Thursday, December 24, 2009
It's All in the Motion
Got it figured out! Just Dance doesn't track physical location. It tracks momentum. The Wiimote's accelerometers are what's being used, almost exclusively. Subtle movements, slow movements, swift movements. This is how the scoring system works, and it's quite subtle. By slowing my movements in half, my scores have immediately doubled.
What's more, I've discovered a nasty little secret about this game: you don't need to follow the dancers at all. Not one bit. As long as you keep the proper tempo, and move your Wiimote at the key moments, you can perform any dance moves you wish. You can even sit on the couch and do nothing but turn your wrist. That's what I've done just now, in fact.
This has definitely proven one thing: the "hardcore" game critics who bashed this game so mercilessly have no clue what they are talking about. I doubt any of them even bothered to play more than one or two songs. If I could crack this nut on the first night, then they should have, too. They're not even trying. Frankly, if this is what passes as video game journalism in 2009, then we need to sweep out the whole damned lot.
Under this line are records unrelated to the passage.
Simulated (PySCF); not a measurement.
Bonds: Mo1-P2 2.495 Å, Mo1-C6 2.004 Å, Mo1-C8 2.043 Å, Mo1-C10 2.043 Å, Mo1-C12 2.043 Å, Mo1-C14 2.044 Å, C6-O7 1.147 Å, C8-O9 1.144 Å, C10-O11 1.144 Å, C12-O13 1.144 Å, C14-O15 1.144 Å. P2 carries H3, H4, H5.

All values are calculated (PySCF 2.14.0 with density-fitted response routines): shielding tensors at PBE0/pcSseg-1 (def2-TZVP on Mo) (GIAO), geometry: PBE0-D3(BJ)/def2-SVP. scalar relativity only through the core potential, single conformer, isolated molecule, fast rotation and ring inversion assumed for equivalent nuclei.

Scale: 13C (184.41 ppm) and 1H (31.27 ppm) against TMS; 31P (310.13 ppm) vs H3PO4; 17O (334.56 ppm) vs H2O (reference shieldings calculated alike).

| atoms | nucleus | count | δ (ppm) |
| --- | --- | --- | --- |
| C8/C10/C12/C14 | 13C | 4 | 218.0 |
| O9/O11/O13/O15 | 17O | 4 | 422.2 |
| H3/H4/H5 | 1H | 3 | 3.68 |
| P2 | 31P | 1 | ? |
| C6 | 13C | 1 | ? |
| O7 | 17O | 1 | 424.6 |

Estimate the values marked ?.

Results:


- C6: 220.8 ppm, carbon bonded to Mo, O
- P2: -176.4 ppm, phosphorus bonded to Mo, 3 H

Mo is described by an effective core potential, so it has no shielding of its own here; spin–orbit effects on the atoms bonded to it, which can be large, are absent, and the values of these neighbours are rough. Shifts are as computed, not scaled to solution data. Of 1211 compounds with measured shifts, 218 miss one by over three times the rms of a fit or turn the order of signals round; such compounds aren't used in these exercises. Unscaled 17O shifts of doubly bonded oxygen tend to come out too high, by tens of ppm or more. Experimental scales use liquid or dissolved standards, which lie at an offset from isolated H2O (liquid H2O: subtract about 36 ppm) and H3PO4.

This also raises the possibility of real improvisation in Just Dance. The Wiimote is only paying attention to the acceleration. That means you have far more freedom than Ubisoft has let on. I suspected all along that this game offered more freedom than the Dance Dance Revolution school of rhythm games. I think we're going to discover just how much freedom we've got.
Just Dance is the spiritual cousin to Wii Music. They're poinitng the way to the post-DDR, post-Guitar Hero world. And that revolution can't come soon enough. This is easily one of the year's best video games.